Deploy trained model

# parameters for AI-platform
MODEL_NAME=babyweight
MODEL_VERSION=ml_on_gcp
MODEL_LOCATION=$(gsutil ls gs://${BUCKET}/babyweight/export/exporter/ | tail -1)

# deploy model in the AI-platform
gcloud ai-platform models create ${MODEL_NAME} --regions $REGION
gcloud ai-platform versions create ${MODEL_VERSION} --model ${MODEL_NAME} --origin ${MODEL_LOCATION} --runtime-version $TFVERSION

Data_Ingesting

Data On-Premise

This might be the simplest case where we just need to drag-and-drop the data into the google cloud bucket.

We can use gsutil to move data to *Google Cloud Storage**:

# This copy all the text files in my local directory to my GCP bucket
gsutil cp *.txt gs://my-bucket

In more general format:

# include -m here to enable multi-threading
gsutil -m cp -r [SOURCE_DIRECTORY] gs://[BUCKET_NAME]

Large Datasets

Definition of large here is about 60 TB of data. One of the newly available options is receiving a physical Google device called a Transfer Appliance, which is Google’s rackable high-capacity storage server. Once received we can load data at our own datacenter on the transfer appliance and ship the data over to GCP.

Adaptable_ml_system

The distribution of input data can change for a number of reasons. For example, sometimes the distribution of the label changes. We’ve looked at the natality dataset in BigQuery and tried to predict baby weight. We might notice that baby weight has actually changed over time. It peaked in the 1980s and has since be declining.

distribution_change

When the distribution of the label changes, it could mean that the relationship between features and labels is changing as well. At the very least, it’s likely that our model’s predictions which will typically match the distribution of the labels in the training set will be significantly less accurate.

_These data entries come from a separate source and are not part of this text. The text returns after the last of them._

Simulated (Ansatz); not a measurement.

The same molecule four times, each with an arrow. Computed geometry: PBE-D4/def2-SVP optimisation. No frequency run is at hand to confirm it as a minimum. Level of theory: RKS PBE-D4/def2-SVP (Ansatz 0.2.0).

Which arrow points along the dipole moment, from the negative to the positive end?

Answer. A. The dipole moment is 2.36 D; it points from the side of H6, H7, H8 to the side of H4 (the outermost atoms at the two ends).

Sometimes, it’s not labels but the features that change their distributions. This would be a more obvious cause of effecting model prediction accuracy.

To remedy this, take the following precautions:

Monitor descriptive statistics for our inputs and outputs
Monitor our residuals as a function of our input
Use custom weights in our loss function to emphasize data recency
Use dynamic training architecture and regularly retrain our model

Training/Serving Skew

Three common causes for this problem:

A discrepancy between how we handle data in the training and serving pipeline.
A change in the data between when we train and when we serve.
A feedback loop between our model and our algorithm.

One of the best ways of mitigating training serving skew is to write code that can be used for both development and production. If development production were the same, this would be relatively trivial, but often times, they’re different.

In the Jupiter notebook in this link you will see how to use polymorphism to abstract the environment dependent aspects of the code while also reusing the parts of the code that need to remain functionally equivalent.

A common scenario we might encounter is that our training data is already collected and is in batches while our serving data comes in stream. In development, we might ingest data from CSV files and use our model to write our predictions to other CSV files. In production though, our users are making requests in real-time, and so our input will be streaming.

development-serving-data

In GCP, streaming input can be captured by Pub/Sub and our output could be sent to some data warehouse. Critically, the input and output steps are different in these two pipelines are shown above. In order to use polymorphism here, we will define an abstract class within our two functions read instances and write predictions, and these functions will be left abstract. They are readInstances() and writePredictions(). We will then implement those functions into child classes, TextInputOoutput, which will be our development pipeline, and PubSub BigQuery,which will be our production pipeline.

polymorphism

High_performance_ML_system

Training for high-performing model

Things to consider:

training budget： time and cost
scale: time and accuracy trade-off
one strong machine or several weaker machines
transfer learning for time-saving

tuning_performance_to_reduce_training_time

Predictions

Considerations for inference time:

Time for each prediction
Cost
Scale. Do we do predictions on single machines or a distributed system

We usually scale out the predictions onto multiple workers. Essentially, each prediction is handled by a microservice and we can replicate and scale out the predictions using Kubernetes or App Engine.

Distributed training

We could run the ML model on a hardware that was suitable for GPUs or TPUs. We can also scale out the training onto multiple machines. However, all these three suing heterogeneous systems for ML training, training on distributed systems of machines or experimenting with model architectures, they all add complexity to our production ML system.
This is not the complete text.